These four offenses are the most common types a person is likely to be charged with in relation to the unlawful possession of a controlled substance:
- Possession of a Controlled Substance
- Possession of Drug Paraphernalia
- Possession with Intent to Deliver
- Delivery of a Controlled Substance
In most instances, drug charges come about in one of two ways:
- Through a search of an individual or their vehicle after a police interaction or traffic stop.
- Through an investigation conducted by law enforcement where controlled substances are seized via buys or search warrants.
The first situation generally results in a person getting charged with misdemeanors. The second, not surprisingly, normally leads to felony charges. There is a tremendous amount of nuance to defending a drug case, especially a felony drug case. As a result, they can be very complicated and often involve preliminary hearings, suppression hearings, and trials.
As a general rule, the more rural the county the more harshly they will view any charge, including possession of a controlled substance. This is especially true when talking about felony drug possession. This dynamic in and of itself can significantly increase your risk of receiving a sentence of incarceration.
Your prior record is the other big factor when making an initial determination of the likely outcome in your case. Why?
Accelerated Rehabilitative Disposition (ARD) and Possession Without Verdict (PWOV) are potentially available to Defendant’s with minimal or no prior record in some drug related cases. These programs allow some drug related charges to be expunged upon completion of the program. The programs generally consist of a period of probation along with other sanctions and treatment options depending on the facts and circumstances of your individual case. However, if you are not eligible for the ARD or PWOV program, especially if you are charged with a felony, it is likely you may be facing a period of incarceration. This is especially true if you have a significant prior record or were arrested in a rural county.

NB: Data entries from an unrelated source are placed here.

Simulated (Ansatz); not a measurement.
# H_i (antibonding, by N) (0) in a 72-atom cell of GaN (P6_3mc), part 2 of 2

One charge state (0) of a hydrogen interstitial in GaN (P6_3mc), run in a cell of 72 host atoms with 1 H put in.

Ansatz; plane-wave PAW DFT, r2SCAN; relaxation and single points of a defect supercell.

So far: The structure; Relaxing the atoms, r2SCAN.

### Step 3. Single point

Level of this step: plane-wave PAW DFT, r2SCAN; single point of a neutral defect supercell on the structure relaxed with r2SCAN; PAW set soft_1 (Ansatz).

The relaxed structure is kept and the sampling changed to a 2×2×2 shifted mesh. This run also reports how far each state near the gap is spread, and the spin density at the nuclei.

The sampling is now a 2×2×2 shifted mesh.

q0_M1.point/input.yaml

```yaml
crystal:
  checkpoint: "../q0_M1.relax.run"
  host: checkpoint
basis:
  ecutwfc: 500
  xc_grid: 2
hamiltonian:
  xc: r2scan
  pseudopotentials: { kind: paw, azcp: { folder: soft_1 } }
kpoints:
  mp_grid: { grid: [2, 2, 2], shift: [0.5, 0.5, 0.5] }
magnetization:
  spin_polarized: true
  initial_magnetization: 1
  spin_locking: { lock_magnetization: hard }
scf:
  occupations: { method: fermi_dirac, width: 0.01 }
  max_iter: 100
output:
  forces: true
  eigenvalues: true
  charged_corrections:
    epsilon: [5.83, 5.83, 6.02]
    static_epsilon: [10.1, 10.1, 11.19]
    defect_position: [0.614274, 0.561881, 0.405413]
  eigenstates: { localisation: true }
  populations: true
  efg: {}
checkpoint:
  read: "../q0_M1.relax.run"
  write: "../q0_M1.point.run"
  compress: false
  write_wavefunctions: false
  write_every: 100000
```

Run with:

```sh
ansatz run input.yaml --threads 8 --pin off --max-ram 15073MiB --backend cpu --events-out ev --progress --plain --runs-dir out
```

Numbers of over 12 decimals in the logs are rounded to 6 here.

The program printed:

At that hearing, credibility is not at issue. What I mean by that is the Judge MUST accept EVERYTHING the Commonwealth witness says as true. This dynamic can frustrate a person charged with an offense, most notably in circumstances where they believe the facts are being exaggerated or fabricated all together. In that circumstance the defendant must understand that the preliminary hearing is only one stop in the criminal justice process. And, even though the burden is very much tilted towards the Commonwealth at that stage, the hearing can still serve as a great place to cross examine witnesses and lock them into testimony which can be used at trial if need be.
I’m sure everyone has heard someone say, “he got off on a technicality”. That technicality generally refers to a case or a charge being dismissed because someone’s Constitutional rights were violated. The Constitution exists to make sure law enforcement doesn’t over step their bounds. The by-product of this dynamic is that a violation of a person’s Constitutional rights occasionally leads to a case or a charge being dismissed. In essence, the Constitution doesn’t allow law enforcement to pull someone over or search their person without a reason. It also doesn’t allow them to search a car or a house without basis. In the end, these are just a few of the issues that could be front and center in your case. It is important you and your attorney understand these issues as that understanding can be the difference between a conviction and incarceration and the charges being dismissed.
Possession with Intent to Deliver cases are rarely direct evidence cases. What that means is that they are more often than not proven through circumstantial evidence. Unlike direct evidence where someone testifies they observed something through one of their senses, circumstantial evidence requires the use of reason to tie one fact to another. It’s the difference between saying John Doe possessed the drug because I pulled them out of his pocket and saying John Doe possessed the drugs because these facts and circumstances point to him. Because most PWID cases are circumstantial, the devil is in the details. As a result, your attorney’s understanding of those details and their interplay with the law will often make or break your case.
As one might expect, this is not an exhaustive list of the things you should be aware of as you navigate through the judicial system with a charge relating to the possession of a controlled substance. However, it’s a good start.